Planet Earth has hosted this life and so much more for upward of 3.9 billion years. The moon, as far as we know, has been sterile and lifeless that whole time.
With the Apollo 11 moon landing, we took microbial life on Earth to the most extreme environment it has ever been in. Which means the human feces — along with bags of urine, food waste, vomit, and other waste in the bags, which also might contain microbial life — on the moon represents a natural, though unintended, experiment.
The question the experiment will answer: How resilient is life in the face of the brutal environment of the moon? And for that matter, if microbes can survive on the moon, can they survive interstellar travel, making them capable of seeding life across the universe, including on places like Mars?
Wait, astronauts pooped on the moon and just left it there?!
After Neil Armstrong descended from the Eagle lander, becoming the first human to set foot on the moon, the very first picture he took on the surface shows, yes, the moon’s cratered surface, but also a white jettisoned trash bag (or jett bag).
I can’t confirm there are feces in this particular bag (Buzz Aldrin declined to comment for this story), but there’s definitely one like it on the moon that contained or still contains human waste, according to the NASA History Office.
Apollo 16 astronaut Charlie Duke spent 71 hours on the moon in 1972. On a recent phone call, he confirmed that the crew left human waste behind.

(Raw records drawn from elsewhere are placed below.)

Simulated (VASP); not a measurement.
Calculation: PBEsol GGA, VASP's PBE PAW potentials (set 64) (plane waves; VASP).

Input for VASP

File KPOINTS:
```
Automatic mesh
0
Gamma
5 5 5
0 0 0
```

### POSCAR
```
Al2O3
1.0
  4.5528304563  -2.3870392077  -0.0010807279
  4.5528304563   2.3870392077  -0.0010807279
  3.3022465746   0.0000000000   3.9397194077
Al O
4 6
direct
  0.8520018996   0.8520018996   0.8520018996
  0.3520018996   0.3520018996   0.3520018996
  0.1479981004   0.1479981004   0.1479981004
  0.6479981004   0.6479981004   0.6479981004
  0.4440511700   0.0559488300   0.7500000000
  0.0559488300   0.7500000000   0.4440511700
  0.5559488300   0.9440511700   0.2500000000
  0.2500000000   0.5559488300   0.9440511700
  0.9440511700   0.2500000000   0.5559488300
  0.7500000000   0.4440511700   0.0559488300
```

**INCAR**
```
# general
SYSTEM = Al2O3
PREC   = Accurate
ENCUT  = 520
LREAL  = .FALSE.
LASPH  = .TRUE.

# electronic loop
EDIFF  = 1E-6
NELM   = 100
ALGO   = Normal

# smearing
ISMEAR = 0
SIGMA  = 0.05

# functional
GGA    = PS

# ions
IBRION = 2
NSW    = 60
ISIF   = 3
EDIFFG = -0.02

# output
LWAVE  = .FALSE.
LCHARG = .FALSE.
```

“We did,” he says. “We left urine that was collected in a tank … and I believe we had a couple of bowel movements — but I’m not sure — those were in a trash bag. We had a couple of bags of trash we kicked out on the lunar surface.”
(You might be thinking, “Wait he was on the moon for nearly three days and he’s unsure if he pooped there?” As he told me, “Three days is not bad to have without a bowel movement.” Fair enough?)